Читать книгу Heat Transfer 1 - Bouchaib Radi, Ghias Kharmanda, Michel Ledoux - Страница 12
I.3. Interlude
ОглавлениеLet us imagine, in a “B movie” context, a somber hostel in the gray fog of a port in the middle of nowhere. Sailors from a faraway marina come and drink away their troubles. And as always, the drink helping them along, they turn to fighting.
Let us entrust Ludwig Boltzmann to direct the film. Our B movie heroes are getting agitated, delivering blows to one another. Each one of them has moderate kinetic energy, distributed heterogeneously among them in the room. For some reason, they get involved in a general brawl. Their average kinetic energy becomes much greater.
In everyday language, we would say that things are hotting up.
This would bring us right into line with a fundamental concept of Boltzmann, who was the first to hypothesize that heat is made up of molecular agitation. The temperature in a gas is proportional to the average quadratic energy of the molecules that make it up:
Using this model, we will return to the physical basis for all transport phenomena.
On the way, we rarely escape from the explosion of a door or a window, giving in under the repeated beatings of the brawlers.
We have just modeled the pressure, due to the transfer of the quantity of movement on the surface, by the impact of molecules.
Let us now imagine that the altercation is initially located in the corner of the room: a smaller group starts fighting between themselves.
From kicks to punches, after multiple impacts within the group and its immediate neighbors, the agitation will spread: we have just seen the mechanism of heat propagation by transfer of impacts.
Let us place an imaginary separation (geometrically but immaterially defined) at the center of the room. Let us count the sailors that cross through it within a unit of time.
This wall is now crossed by kinetic energy: we have defined a flow of heat.
Let us put a metal ring with a surface area of S = 1m2 in the room. On both sides of this ring, the blows exchanged constitute a transfer of kinetic energy – we have just defined the heat flow density.
And we have just understood the nature of the propagation of thermal flows by impacts.
Let us suppose that the great majority of the brawlers come from a ship with a white uniform. Let us suppose that another boat in the port has uniforms that are red. The red ones are initially all united. We will then quickly see that the red mariners, as they receive and return blows, spread out across the room. We have just shown the mechanism of diffusion of matter, of a component within a mixture.
We will have a better qualitative understanding that the fundamental law of conduction (Fourier Law) is formally identical to the law for the diffusion of mass (Fick Law).
Let us put our agitated sailors in the compartments of a flatcar train, where they continue to fight. And let us start the train moving. The kinetic energy that they contain is transported from one point to another.
We have just invented thermal convection.
We can go further.
Let us imagine a series of flatcar trains on a set of parallel tracks. The train furthest to the side is fixed to a platform. All of these trains are full of sailors. Let us suppose that our train follows the outside, parallel rail tracks. No brakes will prevent these trains from moving. Only the last train, at the platform, is stuck.

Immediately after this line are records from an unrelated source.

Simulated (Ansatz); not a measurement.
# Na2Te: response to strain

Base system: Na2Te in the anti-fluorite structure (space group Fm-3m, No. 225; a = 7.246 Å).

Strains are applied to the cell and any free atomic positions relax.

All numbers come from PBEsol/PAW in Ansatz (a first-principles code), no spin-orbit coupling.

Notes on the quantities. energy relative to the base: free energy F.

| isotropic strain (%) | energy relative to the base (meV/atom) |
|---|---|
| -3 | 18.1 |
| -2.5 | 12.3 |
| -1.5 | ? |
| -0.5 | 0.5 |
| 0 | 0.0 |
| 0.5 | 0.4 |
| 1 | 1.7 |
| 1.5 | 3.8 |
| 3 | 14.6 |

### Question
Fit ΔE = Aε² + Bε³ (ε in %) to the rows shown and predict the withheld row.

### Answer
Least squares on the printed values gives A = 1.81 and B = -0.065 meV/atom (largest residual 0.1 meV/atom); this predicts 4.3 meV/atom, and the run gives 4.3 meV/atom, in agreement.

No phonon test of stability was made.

For a reason we do not need to analyze (cinema allows all kinds of fantasy), “clusters” of fighting sailors jump from one wagon to the next. These “clusters” contain a component of speed that is parallel to the train, which will communicate information about the quantity of movement to the adjacent train. These trains will then start to move, more quickly the closer they are to the outside train. And the same occurs up to the train at the platform. This train will not move, but a force will be applied to its brakes.
We have just discovered the mechanism of dynamic viscosity. At the same time, the parallel trains in relative movement give us a picture of the notion of boundary layers.
At the same time, these agitated clusters carry their disordered kinetic energy, “thermal” agitation. We have just seen the mechanism of the thermal boundary layer.
Finally, let us include a few red mariners in the crowd of white. They will be carried with the clusters, and we have just invented the limit layer of diffusion of a species.
We are in a fantasy, and let us benefit from it as far as we can. To finish, let us suppose that this is carnival day; each sailor has a belt equipped with bells.
All the individuals have a different speed, and the impacts are random, all the bells start to jingle, each with a different frequency. The distribution of frequencies will depend on the statistical distribution of speeds (Boltzmann statistics), and the intensity of noise produced will depend on the total agitation energy of the sailors.
We have just understood the basic mechanism of radiation. We have just realized why the theory of radiation needed to use the concepts of statistics derived from the work of Boltzmann – a brilliant pupil of Planck – to produce the emissions spectrum of a black body, for example.
NOTE.– the model is certainly simplistic. The emission comes from quantum transitions in the gas atoms.
Here, we have already deviated from the pure substance of the book, but we could go even further.
Let us suppose that our agitated sailors are in a room with one mobile wall (a nightmare scenario frequently seen on the silver screen).
The incessant impacts of the fighters on this wall create a force that pushes it. This force, reduced to a surface unit, explains the notion of pressure.
By pushing against this wall, our crowd applies work that is greater than the resistance.
Here we see an equivalence spring up between work and heat that, at a fundamental level, are simply two mechanical energies: one ordered and the other disordered. The first principle of thermodynamics is illustrated by this.
We can see that the incidence of an average blow on the wall is rarely normal.
Therefore, an average fighter will have a trajectory that will be reflected off the wall. And only the normal component of its speed will be able to push (or transfer work to) the wall.
Thus, we see that it will be impossible for the crowd (taken to mean a gas) to give all its energy to a mobile wall.
The fundamental mechanism that leads to the second principle of thermodynamics has just been demonstrated.
These “light-hearted” images, which will perhaps not please everyone, were an oral support for the presentation of different transport phenomena by one of the authors. We hope that the reader, once they have studied this book, will want to return to this text. They will then have understood, we hope, the images that lead to the development of thermodynamics.
And if this text has a moral, it would be: Writing down thermodynamics, just like thermal science, is based on continuous equations. The fundamentals of physics that determine these phenomena arise from the field of the discontinuous: discontinuity of matter, divided into particles; discontinuity of light, divided into photons.